I have in mind another problem. A boy joined the air force early in the war, went through all the training, and qualified as a pilot. He was posted to one of the civilian flying schools as an instructor-pilot. My information is that he did not ask for that posting, he was sent there. While on a joyride one night he fell off a hay wagon and his skull was fractured. He is home, and in bad condition. He was refused a pension on the ground that he was employed by a civilian section of the service, and was told that he should make application elsewhere for compensation. Surely this is an obligation of the government. By virtue of the fact that he enlisted, took the training and qualified in the regular service, I suggest

IMx. Gillis.]

that there is an obligation resting on the government, and that he is entitled to compensation. In the services one goes where he is sent and asks no questions.

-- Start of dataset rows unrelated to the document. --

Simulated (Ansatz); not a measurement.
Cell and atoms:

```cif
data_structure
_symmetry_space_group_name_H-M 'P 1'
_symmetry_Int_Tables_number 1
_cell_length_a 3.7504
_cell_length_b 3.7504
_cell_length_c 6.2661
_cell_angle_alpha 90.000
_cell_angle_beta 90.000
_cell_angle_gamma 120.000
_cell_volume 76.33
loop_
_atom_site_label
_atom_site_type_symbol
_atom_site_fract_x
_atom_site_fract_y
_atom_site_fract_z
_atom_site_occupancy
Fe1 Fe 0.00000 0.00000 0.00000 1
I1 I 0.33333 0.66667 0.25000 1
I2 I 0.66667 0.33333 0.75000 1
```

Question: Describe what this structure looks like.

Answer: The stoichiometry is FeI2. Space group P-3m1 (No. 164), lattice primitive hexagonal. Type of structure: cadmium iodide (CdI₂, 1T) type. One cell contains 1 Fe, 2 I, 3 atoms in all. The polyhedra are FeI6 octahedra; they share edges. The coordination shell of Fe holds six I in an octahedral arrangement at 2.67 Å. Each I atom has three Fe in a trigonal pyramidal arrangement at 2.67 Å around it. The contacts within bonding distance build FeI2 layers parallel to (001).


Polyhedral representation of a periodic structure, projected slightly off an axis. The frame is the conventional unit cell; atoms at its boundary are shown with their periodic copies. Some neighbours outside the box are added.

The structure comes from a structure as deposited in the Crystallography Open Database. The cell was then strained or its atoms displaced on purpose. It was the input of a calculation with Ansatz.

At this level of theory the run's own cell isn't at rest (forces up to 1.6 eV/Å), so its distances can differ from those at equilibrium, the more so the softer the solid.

This boy is suffering from a fractured skull. The matter was taken up with the commission, and an adverse ruling was given. Perhaps these are small irritations, but they could be removed. None of them is very difficult; they just require the application of common sense. But we cannot get down to details and work out legislation unless we have men sitting in and giving the matter special attention. If the fisheries committee want to change a label on a salmon can, they meet, work on a bill, perhaps for hours, and approve it. I cannot understand why the government should be averse to reconstituting the committee. I worked with the minister more than twenty years ago in connection with veterans problems. He knows the problems, and I would like to continue to help him by bringing these small irritations to his attention so that he may proceed to remove them and those who were promised everything when the war was on and were hailed as heroes may get a square deal. The amount of money involved would be small.

I should like to bring to the attention of hon. members who may serve on the committee-and I say that because I am reasonably sure it will be set up; there are enough veterans in the house to see that it is set up- the fact that one reason for our having so many veterans problems in all parts of the country is that we have no proper social security measures. A large number of the problems which are dumped into the Department of Veterans Affairs really belong to some other organization, and have to be financed in some other way. But until we have a proper over-all social security set-up in this country, which will provide industrial pensions on a contributory basis, and adequate old age pensions, we shall have to take other action. The problems of first world war widows are not war problems. These widows should be given enough to enable them to live in comfort without having to present themselves as special problems connected with veterans affairs.

Until we have proper social legislation we shall have to continue to pass these matters over to the only department of government which has within its control legislation to ease the burden of these people in their old age. I plead once again with the minister that he set up a committee as soon as he can, so that we may get to work.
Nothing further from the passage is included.